Opened 11 years ago
Closed 11 years ago
#10776 closed defect (fixed)
poset top() function breaks when top element has boolean value False
Reported by: | niles | Owned by: | sage-combinat |
---|---|---|---|
Priority: | major | Milestone: | sage-4.7 |
Component: | combinatorics | Keywords: | beginner, poset, top |
Cc: | niles, novoselt | Merged in: | sage-4.7.alpha4 |
Authors: | Niles Johnson | Reviewers: | Andrey Novoseltsev |
Report Upstream: | N/A | Work issues: | |
Branch: | Commit: | ||
Dependencies: | Stopgaps: |
Description
Posets determine whether there is a top element by converting the element returned by ._hasse_diagram.top()
to a boolean. Instead, the function should check whether the returned value is None
.
Here is the current definition of .top()
:
def top(self): """ Returns the top element of the poset, if it exists. EXAMPLES:: sage: P = Poset({0:[3],1:[3],2:[3],3:[4,5],4:[],5:[]}) sage: P.top() is None True sage: Q = Poset({0:[1],1:[]}) sage: Q.top() 1 """ hasse_top = self._hasse_diagram.top() if hasse_top: return self._vertex_to_element(hasse_top) else: return None
And here is an example showing how it fails:
sage: p = Poset([[0],[]]); p Finite poset containing 1 elements sage: p.list() [0] sage: p.top() sage: p.top() is None True sage: p._hasse_diagram.top() 0 sage: p._hasse_diagram.top() is None False
Attachments (1)
Change History (10)
comment:1 Changed 11 years ago by
- Cc novoselt added
- Milestone set to sage-4.7
comment:2 Changed 11 years ago by
- Status changed from new to needs_review
comment:3 follow-up: ↓ 4 Changed 11 years ago by
Looks good, but it would be nice to mention ticket number in the TESTS ;-)
comment:4 in reply to: ↑ 3 Changed 11 years ago by
Replying to novoselt:
Looks good, but it would be nice to mention ticket number in the TESTS ;-)
Well, actually I've thought about this before -- I think there was a time when the developer guide recommended it. But when I looked into this a few months ago, I couldn't find the recommendation any more, and someone convinced me to drop it with something like the following: Wouldn't it be strange and pointless if, many years from now, the Sage source code were filled with references to ticket numbers that are meaningless to most users?
Do you really think there's a compelling reason to mention the ticket?

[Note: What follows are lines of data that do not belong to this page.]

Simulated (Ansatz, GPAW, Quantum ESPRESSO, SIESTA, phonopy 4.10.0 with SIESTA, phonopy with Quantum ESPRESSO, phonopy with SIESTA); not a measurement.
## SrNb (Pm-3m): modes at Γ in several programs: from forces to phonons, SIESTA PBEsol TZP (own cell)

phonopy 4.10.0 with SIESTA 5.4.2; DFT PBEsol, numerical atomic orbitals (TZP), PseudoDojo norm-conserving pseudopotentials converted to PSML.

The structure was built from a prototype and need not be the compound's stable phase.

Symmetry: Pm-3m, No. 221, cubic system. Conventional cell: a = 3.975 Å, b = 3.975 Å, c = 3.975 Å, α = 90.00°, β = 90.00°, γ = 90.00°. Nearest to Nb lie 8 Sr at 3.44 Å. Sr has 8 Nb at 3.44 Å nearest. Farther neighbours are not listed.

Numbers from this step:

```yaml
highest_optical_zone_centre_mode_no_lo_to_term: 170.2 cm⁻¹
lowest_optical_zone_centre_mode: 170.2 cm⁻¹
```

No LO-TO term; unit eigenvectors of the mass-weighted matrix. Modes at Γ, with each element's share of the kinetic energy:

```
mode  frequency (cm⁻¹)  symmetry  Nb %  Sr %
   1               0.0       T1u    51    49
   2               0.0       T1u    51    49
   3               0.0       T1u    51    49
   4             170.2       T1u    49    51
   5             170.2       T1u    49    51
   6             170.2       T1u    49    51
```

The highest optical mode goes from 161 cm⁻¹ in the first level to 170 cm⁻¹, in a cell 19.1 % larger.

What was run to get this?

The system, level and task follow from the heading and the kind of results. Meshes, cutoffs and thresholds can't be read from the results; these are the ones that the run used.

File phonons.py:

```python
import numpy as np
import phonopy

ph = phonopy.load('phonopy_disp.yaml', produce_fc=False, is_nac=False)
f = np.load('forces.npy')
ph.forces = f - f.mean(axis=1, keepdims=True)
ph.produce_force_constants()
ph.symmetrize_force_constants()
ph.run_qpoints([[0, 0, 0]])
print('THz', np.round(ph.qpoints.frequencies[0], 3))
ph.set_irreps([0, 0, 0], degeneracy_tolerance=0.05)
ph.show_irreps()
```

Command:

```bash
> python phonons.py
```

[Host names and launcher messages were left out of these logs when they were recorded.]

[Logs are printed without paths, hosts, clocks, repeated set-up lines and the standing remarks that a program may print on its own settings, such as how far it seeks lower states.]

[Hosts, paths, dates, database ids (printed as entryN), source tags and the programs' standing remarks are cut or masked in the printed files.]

comment:5 follow-up: ↓ 6 Changed 11 years ago by
The fifth bullet in http://sagemath.org/doc/developer/trac.html#section-review-patches
I don't have a strong opinion on it and was only mentioning it since it is required. (I have also realized that I never marked such doctests with the inline comment and I am pretty sure not all bugs that I have reviewed used them...)
As for meaningless references, perhaps it isn't very relevant since most of such "marked" tests should go into TESTS section and not EXAMPLES, so only developers will look at them. On the other hand, I didn't ever have a need to follow these references. But that may be because I am not a sufficiently active developer ;-)
comment:6 in reply to: ↑ 5 Changed 11 years ago by
Replying to novoselt:
The fifth bullet in http://sagemath.org/doc/developer/trac.html#section-review-patches
Well, I stand corrected -- somehow I can't find that list when I'm looking for it; probably because I associate it with reviewing patches rather than creating them.
...
Oh, how embarrassing: checking back, it seems that I *wrote* that line (#9771). So the new patch adds the ticket number :)
thanks for keeping me honest,
Niles
comment:7 Changed 11 years ago by
- Reviewers set to Andrey Novoseltsev
- Status changed from needs_review to positive_review
Well, that was a long time ago ;-) Positive review!
comment:8 Changed 11 years ago by
:) thanks!
comment:9 Changed 11 years ago by
- Merged in set to sage-4.7.alpha4
- Resolution set to fixed
- Status changed from positive_review to closed
patched; written to parallel the code for
.bottom()
.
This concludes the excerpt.